March 11 sees the start of National Apprenticeship week 2013. So, in the next few days and weeks you’ll be hearing a lot about them. However, why are they so good? Why should your organisation take on an apprentice?
Even now the word ‘apprentice’ can conjure up images of young people doing menial and hands-on work. With all this talk about apprentices in the news perhaps we can overlook what exactly an apprentice is - and that it can take many different forms.
In essence, an apprenticeship is a combination of both paid work and training (usually, as in my case, an NVQ). Through ‘learning on the job’, an apprentice can gain valuable experiences that look fantastic on their CV. And I can testify to this.
I am currently a Social Media and Communications Apprentice at Nottingham Community and Voluntary Service (NCVS). There are currently four apprentices at NCVS, and we all get on well. We all have different ambitions for the future and different ideas about how we’ll use our apprenticeship in the future. However, what binds us all together is that we all are thoroughly enjoying working in the voluntary and community sector.
We are, of course, gaining valuable experience of working in an office environment. Even for a temporary job, ‘must have a year of working in an office [environment]’ is often classified as ‘essential’, so on that score alone our work here is important.
However, it goes way beyond that. As opposed to big-business or an unpaid internship down in London, our apprenticeships give us a chance to work in a friendly, local environment. The voluntary sector is a welcoming and open, which suits me well because I feel comfortable and supported by every member of staff.
Apprenticeships are widely encouraged from all sides of the political spectrum. The coalition government has committed to increasing the number of Apprenticeship places available, and has increased funding to encourage people to take them up. Labour is also promoting apprenticeships through the local councils they run.
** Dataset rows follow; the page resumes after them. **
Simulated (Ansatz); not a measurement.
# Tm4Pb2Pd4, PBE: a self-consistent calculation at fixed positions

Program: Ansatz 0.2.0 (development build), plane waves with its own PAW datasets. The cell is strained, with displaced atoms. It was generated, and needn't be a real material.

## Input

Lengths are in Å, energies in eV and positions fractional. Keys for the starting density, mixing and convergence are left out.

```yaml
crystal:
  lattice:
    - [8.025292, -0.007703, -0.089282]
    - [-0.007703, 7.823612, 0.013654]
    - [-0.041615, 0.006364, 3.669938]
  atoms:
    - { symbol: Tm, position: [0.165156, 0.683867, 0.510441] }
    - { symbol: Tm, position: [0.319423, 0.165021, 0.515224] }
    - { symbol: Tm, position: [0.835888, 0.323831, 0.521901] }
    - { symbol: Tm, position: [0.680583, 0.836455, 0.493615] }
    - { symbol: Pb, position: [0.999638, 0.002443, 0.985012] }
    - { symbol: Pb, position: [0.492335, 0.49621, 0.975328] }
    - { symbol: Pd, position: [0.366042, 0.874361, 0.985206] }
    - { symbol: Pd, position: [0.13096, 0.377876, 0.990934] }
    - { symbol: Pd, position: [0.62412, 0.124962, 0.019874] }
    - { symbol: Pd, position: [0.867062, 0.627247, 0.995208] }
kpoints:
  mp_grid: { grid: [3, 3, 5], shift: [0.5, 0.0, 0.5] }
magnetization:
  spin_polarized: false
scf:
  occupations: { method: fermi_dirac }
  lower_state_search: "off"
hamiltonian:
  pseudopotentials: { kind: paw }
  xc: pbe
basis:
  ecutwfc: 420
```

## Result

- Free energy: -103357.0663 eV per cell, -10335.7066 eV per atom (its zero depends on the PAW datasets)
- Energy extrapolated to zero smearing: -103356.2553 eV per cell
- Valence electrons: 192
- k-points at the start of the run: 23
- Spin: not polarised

The overwhelming evidence suggests that apprenticeships work – they do result in increased employment chances. Not only for the apprentices like me, but for the employers like NCVS. Research shows that the experience is a positive one for the vast majority of employers.
Apprenticeships have a real potential to provide exciting new routes into the voluntary sector for people who currently don’t traditionally think of a career in it – I never imagined I’d end up doing communications for an organisation like NCVS, but in no way have I ever looked back!